Louis N. Beaudry

Status: looking for family!

To say Louis Napoleon Beaudry was the easiest research case I've ever done wouldn't be too much of an overstatement.

I was excited to find this perfectly preserved, labeled, CDV in Ellicott City, Maryland - a cute little town just outside of Baltimore which is also home to the United States' oldest surviving railroad station. If I had known that, I probably would have spent a bit more time soaking in the history, rather than just glancing at it from across the street.

Louis didn't show up on FamilySearch instantly, which usually gives me sort of a scare. So I turned to Google and searched for the art studio listed on the back of his portrait: JC Parks Art Studio, Montreal. And, in the first time in FFP history, this search didn't just lead me to dates of operation with which to narrow down my search parameters; it actually lead me to Louis himself.

The fourth search result included a name - Louis Napoleon Beaudry - next to the name of the same exact art studio. This couldn't be a coincidence. So I clicked into it.

It took me to the "Public Member Photos and Scanned Documents" page on Ancestry; you know, that pesky page where you can't click on any of the enticing photos unless you have a paid subscription...what a tease!

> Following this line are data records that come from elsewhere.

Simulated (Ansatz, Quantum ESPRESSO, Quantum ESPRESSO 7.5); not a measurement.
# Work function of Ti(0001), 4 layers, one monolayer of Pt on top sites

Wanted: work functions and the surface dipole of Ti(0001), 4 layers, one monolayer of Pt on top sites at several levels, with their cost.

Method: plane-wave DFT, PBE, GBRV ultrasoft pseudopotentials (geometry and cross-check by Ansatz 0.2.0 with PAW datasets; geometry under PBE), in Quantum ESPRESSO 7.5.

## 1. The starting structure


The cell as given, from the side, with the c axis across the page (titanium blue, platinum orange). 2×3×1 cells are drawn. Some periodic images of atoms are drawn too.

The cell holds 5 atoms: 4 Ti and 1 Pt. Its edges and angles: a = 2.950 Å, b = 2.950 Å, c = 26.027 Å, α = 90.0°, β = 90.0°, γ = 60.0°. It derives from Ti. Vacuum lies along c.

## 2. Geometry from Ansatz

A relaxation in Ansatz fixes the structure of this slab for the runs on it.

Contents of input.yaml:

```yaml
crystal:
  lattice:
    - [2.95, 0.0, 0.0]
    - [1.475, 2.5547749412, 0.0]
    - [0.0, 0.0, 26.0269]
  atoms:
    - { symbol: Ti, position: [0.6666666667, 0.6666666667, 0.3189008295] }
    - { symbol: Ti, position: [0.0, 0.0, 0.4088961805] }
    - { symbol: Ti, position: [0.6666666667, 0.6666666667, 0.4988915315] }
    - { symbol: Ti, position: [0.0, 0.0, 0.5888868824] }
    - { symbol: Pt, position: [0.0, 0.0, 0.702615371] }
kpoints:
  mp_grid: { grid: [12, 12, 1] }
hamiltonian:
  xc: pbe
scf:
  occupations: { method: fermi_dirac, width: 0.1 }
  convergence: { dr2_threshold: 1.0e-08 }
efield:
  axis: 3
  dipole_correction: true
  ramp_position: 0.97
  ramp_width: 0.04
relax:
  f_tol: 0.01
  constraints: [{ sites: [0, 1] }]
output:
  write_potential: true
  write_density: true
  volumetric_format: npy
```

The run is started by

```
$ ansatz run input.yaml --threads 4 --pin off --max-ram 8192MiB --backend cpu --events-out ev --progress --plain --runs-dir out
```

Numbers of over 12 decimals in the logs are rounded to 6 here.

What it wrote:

But I didn't have to click on a photo to come to the conclusion that I had found my guy. Because right there, in perfect view, was the same exact portrait taken at a slightly different angle. Oh boy, I thought. I'm going to make this Ancestry user the happiest person on earth.

Armed with Louis' full name, I began to put pieces of his story together.

Louis Napoleon Beaudry was born in 1833 in Highgate, Vermont, a small community just south of the Canadian border.

He appears in an 1881 Canadian Census, living with his wife, Pearlie. It would appear that they had lived in Quebec since at least 1875, as their youngest daughter's birthplace is listed as Quebec rather than USA like the rest of the family. Louis and Pearlie (nee Schermerhorn) had five children at this point in life:

  • Minnie Luella, aged 18

  • John S., aged 16

  • Mary Angelina, aged 14

  • Louis Charles, aged 10

  • Eve Rose, aged 5

Louis worked as a Methodist pastor, and interestingly he lists his 'nationality' and 'race' as French, as do his children, despite being born in the United States. Perhaps they weren't too fond of Vermont.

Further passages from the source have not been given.